Stack smashing protection defends against a common step-3 attack of modifying the saved return-address pointer on the stack as part of a control-flow hijack attack.
Stack smashing protection detects buffer overflows of local stack-based buffers, which overwrite the saved return address. By placing a random value (called cookie or canary) between the return address and the local buffers at function entries, the integrity of the cookie can be checked before the return of the function and thus the overflow can be detected. SafeSEH and SEHOP also validate exception handler pointers on the stack before they are used, which makes them, together with stack cookies, a type of Control-flow Integrity solution. These techniques provide the weakest protection: they place checks only before a small subset of indirect jumps, focusing checking the integrity of only some specific code pointers, namely saved return addresses and exception handler pointers on the stack. Furthermore, the checks can be bypassed. Cookies, for instance, can detect a buffer overflow attack but not a direct overwrite (e.g., exploiting an indexing error).

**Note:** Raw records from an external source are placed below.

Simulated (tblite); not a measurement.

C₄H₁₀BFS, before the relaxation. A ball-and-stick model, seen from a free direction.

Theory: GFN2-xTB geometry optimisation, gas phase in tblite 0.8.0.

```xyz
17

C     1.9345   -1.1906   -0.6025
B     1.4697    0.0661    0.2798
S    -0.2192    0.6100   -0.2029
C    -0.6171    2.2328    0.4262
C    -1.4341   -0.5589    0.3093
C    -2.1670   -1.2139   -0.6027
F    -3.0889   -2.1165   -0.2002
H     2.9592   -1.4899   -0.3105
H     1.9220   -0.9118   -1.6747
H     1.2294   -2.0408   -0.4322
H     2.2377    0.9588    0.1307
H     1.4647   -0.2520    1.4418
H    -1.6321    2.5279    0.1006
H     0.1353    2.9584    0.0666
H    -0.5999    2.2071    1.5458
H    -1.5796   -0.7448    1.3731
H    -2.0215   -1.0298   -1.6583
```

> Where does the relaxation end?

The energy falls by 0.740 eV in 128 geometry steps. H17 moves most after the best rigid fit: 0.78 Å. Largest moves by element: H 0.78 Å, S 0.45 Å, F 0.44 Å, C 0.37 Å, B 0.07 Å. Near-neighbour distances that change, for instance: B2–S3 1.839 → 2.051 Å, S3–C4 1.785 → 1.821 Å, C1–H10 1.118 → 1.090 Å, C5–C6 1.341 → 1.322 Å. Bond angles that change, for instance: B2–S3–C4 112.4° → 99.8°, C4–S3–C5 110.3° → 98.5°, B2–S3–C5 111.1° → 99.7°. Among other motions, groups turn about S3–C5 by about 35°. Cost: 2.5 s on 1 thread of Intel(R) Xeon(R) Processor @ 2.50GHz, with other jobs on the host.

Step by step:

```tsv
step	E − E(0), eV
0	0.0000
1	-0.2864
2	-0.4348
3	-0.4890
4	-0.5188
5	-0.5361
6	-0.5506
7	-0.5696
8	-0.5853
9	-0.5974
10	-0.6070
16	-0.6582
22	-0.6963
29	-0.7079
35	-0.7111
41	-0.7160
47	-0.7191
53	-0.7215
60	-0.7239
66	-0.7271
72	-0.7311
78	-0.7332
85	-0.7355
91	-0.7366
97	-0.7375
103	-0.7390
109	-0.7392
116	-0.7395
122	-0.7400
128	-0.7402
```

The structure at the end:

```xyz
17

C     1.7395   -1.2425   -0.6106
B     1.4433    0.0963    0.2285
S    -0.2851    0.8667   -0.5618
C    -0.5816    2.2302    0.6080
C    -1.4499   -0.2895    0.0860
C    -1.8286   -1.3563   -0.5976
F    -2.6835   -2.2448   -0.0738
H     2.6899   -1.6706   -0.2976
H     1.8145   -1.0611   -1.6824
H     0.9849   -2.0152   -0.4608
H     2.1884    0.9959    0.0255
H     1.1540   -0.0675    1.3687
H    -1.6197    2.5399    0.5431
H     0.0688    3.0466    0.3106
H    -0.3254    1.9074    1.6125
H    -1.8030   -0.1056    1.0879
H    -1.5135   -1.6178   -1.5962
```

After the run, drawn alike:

Data Execution Protection works by marking every page as exclusively for write (a data page) or for execution. Normally there are so many good targets already in executable pages that the attacker does not need to try and execute modified data in a data page as code though.
DEP/W⊕X can protect against code injection attacks, but does not protect against code reuse attacks like ROP. ROP exploits can be generated automatically, and large code bases like the C library usually provide enough gadgets for Turing-completeness.
JIT compilation also means that DEP cannot always be fully enforced…
Practically all modern CPUs support setting non-executable page permissions, so combined with non-writable code, enforcing W⊕X is cheap and practical. However in the case of JIT compilation or self-modifying code, W⊕X cannot be fully enforced. For the sake of completeness, we note that another randomization approach, Instruction Set Randomization (ISR) can also mitigate the execution of injected code or the corruption of existing code by encrypting it. But due to the support for page permissions, the much slower ISR has become less relevant and because of the limited space we will not cover it in more detail in this paper.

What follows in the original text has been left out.